Modern low RPM (Revolutions Per Minute) turbines are very quiet, with sound levels usually below that of typical ambient noise in the home. Wind turbine sounds come from two primary sources, mechanical and aerodynamic. As with many technologies, there have been substantial improvements over time. Noise reduction often coincides with increases in turbine efficiency, so industry has been particularly motivated to make these improvements. Measured sound levels from wind turbines depend on several factors, including weather conditions, the number of turbines, turbine layout, local topography, the particular turbine being used, distance between the turbines and the listener, local vegetation, and the time of day and time of year. As noted above wind power and thus wind turbine noise tends to be greater at night and in the winter.

Mechanical sounds originate from the various moving parts within the wind turbine: the generator, the hydraulic systems, and the gearbox. The sound is associated with the rotation of mechanical and electrical equipment as it produces electricity. Strategies to mitigate these mechanical sounds including suppression and isolation of vibration and fault detection are commonly used in modern turbines. In turbines using these strategies, mechanical noise is not generally audible above the aerodynamic noise of the blades or the ambient noise in the environment other than during the brief application of mechanical brakes.
How loud
Aerodynamic noise is associated with the movement of the blades through the air. This is the dominant source of audible noise from wind turbines. However, these aerodynamic sounds can often be masked, at least in part, by other sources of ambient noise such as wind blowing through the trees or over houses, the movement of nearby cars and trucks on the road, or other sounds in the home like the compressor on a refrigerator or the blower fan of a furnace.

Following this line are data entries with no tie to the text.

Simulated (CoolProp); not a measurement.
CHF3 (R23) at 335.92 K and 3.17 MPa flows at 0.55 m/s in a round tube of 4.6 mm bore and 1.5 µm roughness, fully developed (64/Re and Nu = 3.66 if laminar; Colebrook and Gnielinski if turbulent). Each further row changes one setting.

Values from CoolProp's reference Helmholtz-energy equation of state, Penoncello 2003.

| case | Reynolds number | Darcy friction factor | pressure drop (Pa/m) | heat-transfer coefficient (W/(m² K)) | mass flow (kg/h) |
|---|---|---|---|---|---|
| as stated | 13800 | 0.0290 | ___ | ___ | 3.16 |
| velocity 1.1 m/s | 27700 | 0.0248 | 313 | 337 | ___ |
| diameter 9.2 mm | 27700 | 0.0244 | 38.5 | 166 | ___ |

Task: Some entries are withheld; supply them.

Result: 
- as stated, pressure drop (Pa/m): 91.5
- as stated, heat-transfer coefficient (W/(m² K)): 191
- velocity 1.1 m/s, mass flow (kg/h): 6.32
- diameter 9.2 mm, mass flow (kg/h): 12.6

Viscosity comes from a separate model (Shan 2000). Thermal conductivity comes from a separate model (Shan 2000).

Aerodynamic sound generally increases with the rotational speed of the blades when turbulence in the air layers near the blades is more strongly generated. Strategies for reducing aerodynamic noise include adaptive approaches and wind turbine blade modification methods. While the aerodynamic sounds associated with turbine blades are complex, two types of sound—“swooshing" and "low frequency"— are the most commonly discussed. The swooshing effect is caused by the blade tip passing through the air and its changing distance from the observer as it rotates. Environmental factors including wind speed variations in space, thermal inversions and other meteorological effects, the presence of other wind turbines, and the topography of the site, may interact to modulate the swooshing sound into what is described as a thumping sound, but
this thumping (more formally known as impulsive sound) is an unusual occurrence that is often transient, disappearing when the particular set of circumstances that created it pass. For example, a study by the University of Salford concluded that of 155 wind farm sites surveyed, only four exhibited instances of impulsive noise generation and at those sites, impulsive noise occurred 7-15 percent of the time and was able to be mitigated by changes in how the turbines were operated.

Modern turbines employ a number of advanced blade design features that significantly reduce aerodynamic noise. For example, changes to blade designs have been found that can reduce the power intensity of audible sound from wind turbines by as much as half.
How far
In addition to mechanical and aerodynamic sounds, wind turbines can also produce low frequency sound and inaudible vibrations called infrasound. Low frequency sound contains frequencies in the range 20 to 100 Hz and is primarily associated with the operation of older turbine designs that had the rotor downwind of the tower. The low frequency sound in these turbine designs was caused when the blades encountered localized disturbances in the wind that had first passed around the tower. This style of turbine is no longer common.

Infrasound is sound with frequencies below 20 Hz. Infrasound may be generated, at least in part, by turbulence in the air interacting with the leading edge of the blade, but it is more likely caused by small variations in the flow of air over the blade as it passes in front of the tower. The sources of infrasound in modern turbines are yet to be fully explained. However, measurements of sounds emitted by operating utility-scale wind turbines (low-frequency sound, infrasound, tonal sound emission, and amplitude-modulated sound) have found that the intensity of infrasound at a distance of 300 m (984 feet) from homes are well below audibility thresholds.